A security guard stands outside the building near signs advertising the International Monetary Fund/World Bank Spring Meetings in Washington, DC, on April 17, 2025.
Jim Watson | AFP | Getty Images
The International Monetary Fund forecasts U.S. tariffs will help lower the country’s fiscal deficit a touch in 2025 even as the U.S. growth and inflation outlooks worsen thanks to an intensifying trade war.
The 191-nation’s Fiscal Monitor report released Wednesday projects the U.S.’s overall federal deficit will fall to 6.5% of gross domestic product this year, down from 7.3% in 2024.
The narrower gap between spending and revenue is “contingent on higher tariff revenues,” according to the report.
The level was calculated based on the IMF’s “reference point” forecasts, which account for tariff announcements made as of April 4. This includes the U.S.’s reciprocal tariffs announced on April 2, but excludes subsequent rollouts such as the 90-day pause on higher rates and the exemption on smartphones, semiconductors and other technology goods.
Against this backdrop, the deficit is estimated to fall to 5.6% of GDP in the medium term as revenues rise 0.7%, according to the IMF.
Uncertain revenue
To be sure, the report noted “the magnitude of the tariff revenue increase is highly uncertain.”
One of the caveats to the reduced deficit projection is the degree to which tariffs will put downward pressure on imports into the U.S., itself dependent largely on how consumers respond to higher prices. This varies widely across products, the report noted.
Moreover, “the tariff schedule itself is uncertain and plays a crucial role,” the report continued.
The IMF acknowledged another risk to its forecast: whether tariffs lead to a wider slowdown in economic activity that could lead to a downturn in other segments of tax revenue — such as income tax — that offset higher revenues from tariffs.
“These projections are highly uncertain and do not account for measures under discussion in Congress, under budget reconciliation” negotiations, the fund said.
Yields on the benchmark 10-year Treasury note have surged in recent weeks, last trading near 4.40%, as higher tariffs were announced, inflation forecasts raised and as the dollar declined.

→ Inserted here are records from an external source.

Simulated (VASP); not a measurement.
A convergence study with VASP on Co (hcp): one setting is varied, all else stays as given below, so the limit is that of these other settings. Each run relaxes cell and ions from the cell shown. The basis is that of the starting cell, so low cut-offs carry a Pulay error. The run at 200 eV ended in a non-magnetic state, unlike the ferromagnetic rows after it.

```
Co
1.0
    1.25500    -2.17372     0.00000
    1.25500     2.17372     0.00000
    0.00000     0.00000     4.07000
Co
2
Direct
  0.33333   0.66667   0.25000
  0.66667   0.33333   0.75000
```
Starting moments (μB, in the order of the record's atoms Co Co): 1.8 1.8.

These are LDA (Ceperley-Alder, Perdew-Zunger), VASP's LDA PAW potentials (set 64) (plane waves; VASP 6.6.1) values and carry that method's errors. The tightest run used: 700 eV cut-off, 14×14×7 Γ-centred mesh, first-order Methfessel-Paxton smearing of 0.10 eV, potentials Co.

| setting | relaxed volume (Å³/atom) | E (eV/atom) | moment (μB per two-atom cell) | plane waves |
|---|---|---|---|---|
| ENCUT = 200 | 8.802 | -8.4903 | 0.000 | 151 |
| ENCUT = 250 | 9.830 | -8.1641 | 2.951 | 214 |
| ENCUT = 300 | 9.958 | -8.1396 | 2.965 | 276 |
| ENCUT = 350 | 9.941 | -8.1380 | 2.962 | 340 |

If the total size of U.S. government debt continues to surge, the IMF thinks it will push up longer-term interest rates and the cost of financing the debt.
“Specifically, an increase of 10 percentage points of GDP in U.S. public debt between 2024 and 2029 could lead to a 60-basis-point rise in the 5-year forward to 10-year rate,” the IMF staff wrote. One basis point equals 1/100th of a percent, or 0.01.